By Mike Colpitts
Mortgage rates dropped to their second lowest rate on record as worries over European debt concerns sent Treasury bonds lower this week. The rate on the average 30-year fixed rate mortgage hit 4.00% with 0.7 point, according to Freddie Mac.
It was the lowest rate on the 30-year fixed mortgage since reaching a record all-time low of 3.94% the first week of October. The drop in rates, which are set individually by banks and other mortgage lenders, should get more home buyers and homeowners to make mortgage purchases just before the winter season sets in to chill the housing market, which is typical for any year.
The 15-year fixed rate loan also fell to an average of 3.38%, a seven basis point drop from last week. A year ago the same mortgage was 3.63%.
“Market concerns over the European debt market drew investors to U.S. Treasury securities lowering bond yields and mortgage rates,” said Freddie Mac chief economist Frank Nothaft.

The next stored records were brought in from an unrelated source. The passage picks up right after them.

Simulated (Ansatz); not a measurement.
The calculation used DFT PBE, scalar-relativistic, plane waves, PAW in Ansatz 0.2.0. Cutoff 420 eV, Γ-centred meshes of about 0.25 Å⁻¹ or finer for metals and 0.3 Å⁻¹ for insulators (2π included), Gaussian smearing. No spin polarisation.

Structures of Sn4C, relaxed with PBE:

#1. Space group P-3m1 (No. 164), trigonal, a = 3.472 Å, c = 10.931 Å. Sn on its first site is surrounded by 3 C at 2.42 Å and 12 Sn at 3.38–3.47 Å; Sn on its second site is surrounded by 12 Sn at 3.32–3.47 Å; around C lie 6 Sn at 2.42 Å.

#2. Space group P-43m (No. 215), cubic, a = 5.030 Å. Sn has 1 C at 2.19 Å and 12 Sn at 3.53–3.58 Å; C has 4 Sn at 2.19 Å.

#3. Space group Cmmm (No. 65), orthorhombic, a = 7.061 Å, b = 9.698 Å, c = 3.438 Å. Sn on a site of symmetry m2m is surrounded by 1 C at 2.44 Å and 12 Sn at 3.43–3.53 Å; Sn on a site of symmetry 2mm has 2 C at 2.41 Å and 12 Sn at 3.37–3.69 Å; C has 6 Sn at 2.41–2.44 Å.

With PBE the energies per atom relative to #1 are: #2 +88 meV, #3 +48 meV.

The Bureau of Economic Analysis reported the economy grew 2.5% in the third quarter, demonstrating the strongest pace of the year led by a surge in consumer expenditures as consumer spending rose 0.6% during the month of September.
The 5-year adjustable rate mortgage averaged 2.96% for the week with an average of 0.6 point, down from last week’s 3.08% average. The 1-year Treasury indexed ARM also saw a drop, hitting 2.88%, a two basis point decline from the prior week.